Part 1 | Part 2 | Part 3

Editor’s Note: This regular column offers practical insights into various damage mechanisms affecting equipment in the O&G, petrochemical, chemical, power generation, and related industries. Readers are encouraged to send us suggestions for future topics, comments on the current article, and raise issues of concern. All submissions will be reviewed and used to pick topics and guide the direction of this column. We will treat all submissions as strictly confidential. Only Inspectioneering and the author will know the names and identities of those who submit. Please send your inputs to the author at damagecontrol@inspectioneering.com.

Introduction

Part 1 of this Damage Control series on high-temperature creep discussed the fundamental damage mechanics associated with time-dependent creep in metals operating at elevated temperatures. Additionally, typical creep damage morphology was highlighted, including the formation of isolated creep voids that tend to coalesce over time to form micro-cracks, and eventually, macro-cracks that can lead to component failure/rupture. The limitations associated with traditional surface and volumetric inspection practices, attempting to identify creep damage, were also explained. This installment of Damage Control provides practical commentary on performing engineering evaluations to approximate creep damage in pressure components and how the Materials Properties Council (MPC) Omega Creep Method, as described in Part 10 of API 579-1/ASME FFS-1, Fitness-For-Service (API 579), can be leveraged to estimate equipment remaining life [1]. A brief overview of the creep rupture data captured in API 530, based on the Larson Miller Parameter (LMP), is also rendered [2,3]. Furthermore, an overview of the advantages of Omega creep testing is offered herein (including the development of material properties for next-generation high-temperature alloys), and relevant examples of how the API 579-based assessment methodology can be incorporated in advanced, inelastic computational simulation techniques such as finite element analysis (FEA) are provided.

Conventionally, two methods are used to estimate creep damage accumulation and predict pressure component remaining life. They are described below:

  • API 530 (Larson Miller Parameter [3]): Creep rupture data is provided for minimum and average properties in terms of the LMP. This method is commonly used for fired heater tube thickness determination and remaining life estimates.
  • API 579 MPC Omega Method: Creep data is based on strain rate and Omega parameters, and assessment options are available to account for minimum and average properties.

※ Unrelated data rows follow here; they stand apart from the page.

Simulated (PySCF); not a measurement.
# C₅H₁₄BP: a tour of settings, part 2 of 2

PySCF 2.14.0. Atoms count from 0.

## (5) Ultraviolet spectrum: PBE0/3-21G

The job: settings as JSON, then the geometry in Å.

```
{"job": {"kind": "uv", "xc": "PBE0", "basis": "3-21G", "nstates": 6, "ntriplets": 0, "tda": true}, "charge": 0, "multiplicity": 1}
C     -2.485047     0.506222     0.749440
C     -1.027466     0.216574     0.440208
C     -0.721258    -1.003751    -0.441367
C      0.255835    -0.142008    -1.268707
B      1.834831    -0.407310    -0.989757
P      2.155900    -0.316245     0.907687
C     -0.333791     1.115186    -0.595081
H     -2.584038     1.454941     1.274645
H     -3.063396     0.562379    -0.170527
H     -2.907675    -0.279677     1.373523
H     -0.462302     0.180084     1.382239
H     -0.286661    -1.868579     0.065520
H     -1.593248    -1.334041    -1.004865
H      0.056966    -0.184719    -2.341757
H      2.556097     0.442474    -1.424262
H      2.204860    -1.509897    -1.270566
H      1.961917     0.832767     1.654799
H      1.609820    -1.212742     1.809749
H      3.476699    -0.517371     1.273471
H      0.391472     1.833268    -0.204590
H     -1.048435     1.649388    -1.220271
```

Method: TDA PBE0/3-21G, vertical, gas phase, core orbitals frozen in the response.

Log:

In general, for any creep life prediction approach, material properties, stress, and operating metal temperature history (ideally based on thermocouple readings) of a component must be known with reasonable certainty to ascertain meaningful remaining life estimates. Operating data also needs to be documented at a sufficient resolution/frequency to capture any fluctuations (e.g., process upset events) in pressure or temperature. High-temperature excursions can contribute significantly to creep damage accumulation over time, and as such, they should be considered in any fitness-for-service (FFS) assessment. Furthermore, acquiring and compiling tabular operating data that can be manipulated into loading histograms, which incorporate statistical analysis to bound the observed operating trends can be beneficial (the value of this for in-service equipment will be discussed further in Part 3 of this Damage Control series). Such data can also be exercised to perform sensitivity analysis on these input parameters. The reason for requiring complete process data sets in an engineering evaluation is that in general, creep damage accumulation is highly dependent on these parameters, and small changes in long-term metal temperature (or applied stress) can dramatically influence overall behavior in the creep regime and ultimately, remaining life. This phenomenon is discussed further herein, along with other pragmatic insights into state-of-the-art, high-temperature FFS assessment methods and remaining life predictions.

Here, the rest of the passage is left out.